There was once a dream. As with most such dreams, it didn’t look like ever becoming reality. That’s the thing with dreams. If they were more likely, they would be called something else. Plans, maybe. Objectives. This was a dream, a dream of Chelsea, made in Chelsea, for the modern game.

Three months into this dream, it still feels about as stable as the third level of Inception. Even talking about it too much might unsettle it. The dream is over once you realize you’re in a dream. But the reality, with a few early exceptions, has matched the dream. In a way, it has exceeded it, even. After all, it’s real. And it’s spectacular.

“You look at the boys now, there’s so many coming through and doing so well. It’s a bit surreal we are all coming through together and doing it. We are all working hard and, hopefully, we can keep doing well for many years to come.”
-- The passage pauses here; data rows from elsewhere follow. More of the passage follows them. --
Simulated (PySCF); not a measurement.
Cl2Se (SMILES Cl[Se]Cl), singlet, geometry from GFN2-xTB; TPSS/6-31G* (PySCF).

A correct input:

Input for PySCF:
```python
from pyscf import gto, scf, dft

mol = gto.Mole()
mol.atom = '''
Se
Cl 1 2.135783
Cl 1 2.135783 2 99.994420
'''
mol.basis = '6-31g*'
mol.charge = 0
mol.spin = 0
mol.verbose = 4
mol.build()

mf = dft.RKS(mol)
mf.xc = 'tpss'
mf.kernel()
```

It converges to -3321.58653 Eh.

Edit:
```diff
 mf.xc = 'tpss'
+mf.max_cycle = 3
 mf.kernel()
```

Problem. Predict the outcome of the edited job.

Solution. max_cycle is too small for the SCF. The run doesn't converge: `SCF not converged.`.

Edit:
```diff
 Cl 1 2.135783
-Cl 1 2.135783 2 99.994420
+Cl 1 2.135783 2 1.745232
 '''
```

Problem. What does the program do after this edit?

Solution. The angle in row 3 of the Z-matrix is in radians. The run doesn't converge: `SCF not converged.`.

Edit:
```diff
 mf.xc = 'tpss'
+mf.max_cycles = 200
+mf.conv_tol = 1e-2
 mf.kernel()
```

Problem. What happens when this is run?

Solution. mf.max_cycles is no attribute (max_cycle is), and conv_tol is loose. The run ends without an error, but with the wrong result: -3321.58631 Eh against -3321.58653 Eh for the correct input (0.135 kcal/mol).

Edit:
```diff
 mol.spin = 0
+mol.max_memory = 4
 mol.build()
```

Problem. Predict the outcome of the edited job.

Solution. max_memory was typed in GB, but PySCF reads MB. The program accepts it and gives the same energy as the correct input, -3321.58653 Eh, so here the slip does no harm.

The significance of Chelsea building a homegrown core cultivated over a decade in the Academy is not lost on those actually carrying out this project. The likes of Mason Mount, Tammy Abraham, Fikayo Tomori, Callum Hudson-Odoi, Reece James — and hopefully many more to follow — know exactly what this means, precisely because they’ve observed it from the closest possible vantage point, from an early age. They’ve lived Chelsea practically all their lives, and they’re barely into their 20s, if that.

“We can feel that goodwill from the fans, 100 per cent. It’s something they’ve been calling for for a long time, [young] players coming through and doing well for the club. We can feel it on the pitch and we want to give that extra yard for the fans. We’ve been doing that so far and we need to keep that mentality throughout the whole season.

“People wrote us off at the beginning of the season and said we wouldn’t do well. We need to keep proving them wrong.”

Their desire to do well is thus not only rooted in paychecks, egos, and trophies, but true, real, meaningful connections with each other and the club. It’s all the professionalism, and all the romance of football, and if it works out, we’re sitting on a goldmine.

“We have to be a team throughout the whole season to do well. That is something strong within us, that we’re all so close and working so hard for each other.”

“Having all the players around and the fact we are doing it together, we probably are feeding off each other and it’s giving us that fearlessness going into games. There is pressure playing for a massive club and you’ve got stuff to prove, but I think coming through with a lot of similar faces who you have known growing up, it does help a lot.”

-Mason Mount; source: Telegraph

The was once a dream. Dreams do come true. And as long as we keep winning — and as long as the rest of the squad fit in and contribute as well of course — we can keep the inevitable nightmares hiding in the darkest timelines.

“I was basically seeing my friends playing for Chelsea and I was close so it spurred me on to keep working hard every day and keep training well. We all talk to each other and on the Champions League nights, we are like ‘wow, we are playing in the Champions League’. Stuff like that keeps us motivated and it means when the game comes we want to play well and win. At the moment it’s working for us.”

-Fikayo Tomori; source: Telegraph

Long may it last indeed.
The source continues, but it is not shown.